Advanced Classification Library for ArcGIS


Beta Version | December 2012



Downloads:

Introduction

Esri provides only one supervised classification tool for use in ArcGIS 10.0. Maximum Likelihood Classification (MLC) is available through the Multivariate toolbox in the Spatial Analysis extension. The classification toolset in ArcGIS is inadequate compared to the current state of image classification research. This project enhances the software's classification abilities by providing a toolset for performing supervised classification by support vector machines (SVM) and for enhancing classification results in multitemporal studies using a MRF-based contextual classification procedure.

Incorporating contextual information into classification is particularly important for accuracy in the analysis of land cover change. Without it, analyses that rely on the quantitative comparison of land cover types between multiple dates have decreased worth. Even though the accuracy of individual images may be high, the accuracy of the land cover transitions between images will be much lower because of the low spatial and temporal coherence within and between images.

Background on SVM and STM

SVM are state-of-the-art classifiers that have consistently shown the ability for superior classification accuracy in comparison to most other non-contextual classifiers in a variety of situations. In remote sensing, SVM have most often been applied to land cover classification. Huang et al. (2002) assessed the viability of SVM for this purpose, comparing SVM with MLC, Decision Tree Classification (DTC), and Neural Network Classification (NNC). They found SVM was more accurate than MLC, generally more accurate than DTC, and comparable in accuracy to NNC with SVM performing better with higher dimensional input data. Foody and Mathur (2004) also assessed the viability of SVM for this purpose, but substituted discriminant analysis (DA) for MLC in their comparison. The results were similar with SVM outperforming DTC, generally outperforming DA, and comparable with NNC.

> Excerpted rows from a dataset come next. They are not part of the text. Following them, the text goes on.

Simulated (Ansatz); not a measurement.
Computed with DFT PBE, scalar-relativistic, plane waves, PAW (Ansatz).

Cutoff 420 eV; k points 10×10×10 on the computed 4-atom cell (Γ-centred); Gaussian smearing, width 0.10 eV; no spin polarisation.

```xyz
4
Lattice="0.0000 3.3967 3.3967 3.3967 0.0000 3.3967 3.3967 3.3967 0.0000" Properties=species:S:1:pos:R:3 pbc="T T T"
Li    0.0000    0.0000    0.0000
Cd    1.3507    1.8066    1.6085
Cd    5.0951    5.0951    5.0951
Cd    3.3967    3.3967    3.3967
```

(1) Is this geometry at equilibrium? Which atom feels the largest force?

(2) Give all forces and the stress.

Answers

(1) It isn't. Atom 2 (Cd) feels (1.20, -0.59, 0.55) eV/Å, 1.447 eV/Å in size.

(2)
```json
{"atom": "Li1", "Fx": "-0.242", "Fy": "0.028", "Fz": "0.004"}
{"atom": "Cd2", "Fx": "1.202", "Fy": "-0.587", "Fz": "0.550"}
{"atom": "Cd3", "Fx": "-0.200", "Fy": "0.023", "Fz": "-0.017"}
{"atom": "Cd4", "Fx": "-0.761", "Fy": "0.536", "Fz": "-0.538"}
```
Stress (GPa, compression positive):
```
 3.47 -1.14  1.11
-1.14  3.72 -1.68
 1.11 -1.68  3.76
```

For the binary classification problem, SVM fit a maximum margin hyperplane to separate input data after implicitly mapping it to a higher dimensional space. By using a mathematical trick, this mapping does not have to be computed explicitly. Because this hyperplane creates an optimally separating decision boundary and this boundary is created in a higher dimensional space where data is more likely to be linearly separable, SVM tend to yield stable classification accuracies even with pixels of mixed spectral response and classes that are spectrally heterogeneous. SVM are a binary classifier, but are extended to multiclass problems through winner-takes-all or maximum-vote strategies. To interface SVM with ArcGIS, this project makes use of the LIBSVM classification library for support vector machines. LIBSVM was developed by Chih-Chung Chang and Chih-Jen Lin out of the Machine Learning and Data Mining Group at National Taiwan University. It is freely available and specifically developed to enhance SVM usage in other scientific fields. It provides a Python interface, enabling ease of use in a Python scripting environment.

The Spatial-Temporal Modeling Method (STM) is a contextual classification procedure proposed by Liu and Cai in 2012. It uses a maximum a posteriori Markov random field (MAP-MRF) framework to determine the optimal class label for a pixel based on its spectral, spatial, and temporal contextual information. The aim of this procedure is to improve the coherence of class labels in both the spatial and spatial-temporal domains. It adopts a mutual approach to sharing temporal information so that the classification result of a pixel at one date incorporates information about its neighbors at the preceding and following dates. It also incorporates expert knowledge about allowed class transitions in the study area through specification of illogical transitions. Applying the procedure to a sequence of classified images involves iteratively updating the classification of each pixel based on the minimization of an energy function calculated for its spatial and spatial-temporal neighbors. As in Liu and Cai 2012, this implementation uses the well-known Iterated Conditional Modes algorithm to achieve this energy minimization. In contrast to the simulated annealing method used in the paper, however, MRF parameters are here estimated using a least squares minimum energy perturbation method proposed by Melgani and Serpico (2003) due to its computational efficiency.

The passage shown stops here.